NAIROBI, Kenya, Sep 7 -The family of a General Service Unit [GSU] officer who was attached to State House Mombasa is agonising over his whereabouts after he went missing a month ago.

Constable Jorim Odhiambo Abang\’a of Force Number 82367 was last seen on August 7, at about 9pm on Moi Avenue in Mombasa.

According to his wife Joselyn Urandu, the officer had left work that evening and had gone to an entertainment club with colleagues.

"They were walking back to State House and that is when they parted with a colleague with whom they had been drinking. That is the last trace we have been able to make," Ms Urandu told Capital News in an interview on Monday.

Quoting a colleague of her husband, the woman said "he did not go home that night and that is the last time he was seen. Even his housemate did not see him after that."

GSU officers who worked with the missing officer at State House Mombasa told his wife there were signs the man had planned to report to work the following morning, if the arrangement of his official uniform and shoes was anything to go by.

"They told me they found his clothes neatly ironed and polished shoes placed near the door. There were no signs he planned to fail to go to work the following day," she added.

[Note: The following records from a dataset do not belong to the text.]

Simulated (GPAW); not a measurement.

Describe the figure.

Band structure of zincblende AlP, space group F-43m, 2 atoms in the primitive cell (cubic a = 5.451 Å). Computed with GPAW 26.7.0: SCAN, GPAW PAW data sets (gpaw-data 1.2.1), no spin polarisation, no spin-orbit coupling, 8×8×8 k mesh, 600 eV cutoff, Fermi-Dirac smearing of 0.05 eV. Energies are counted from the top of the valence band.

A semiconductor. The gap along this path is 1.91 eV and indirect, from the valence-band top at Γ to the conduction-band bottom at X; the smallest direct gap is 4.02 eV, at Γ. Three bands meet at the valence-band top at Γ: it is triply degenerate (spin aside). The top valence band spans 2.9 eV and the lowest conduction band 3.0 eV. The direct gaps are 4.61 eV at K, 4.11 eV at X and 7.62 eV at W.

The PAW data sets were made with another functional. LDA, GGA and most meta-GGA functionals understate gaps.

"And even when I spoke to him earlier that evening, he was asking for my ID number which he wanted to use to fill a loan application which was found in the house.  He also wanted me to send him his original PIN which I did, but I was surprised when his phone went off the following day," she recalled.

Ms Urandu, a mother of one told Capital News she tried to contact authorities at State House Mombasa but no help has been forthcoming.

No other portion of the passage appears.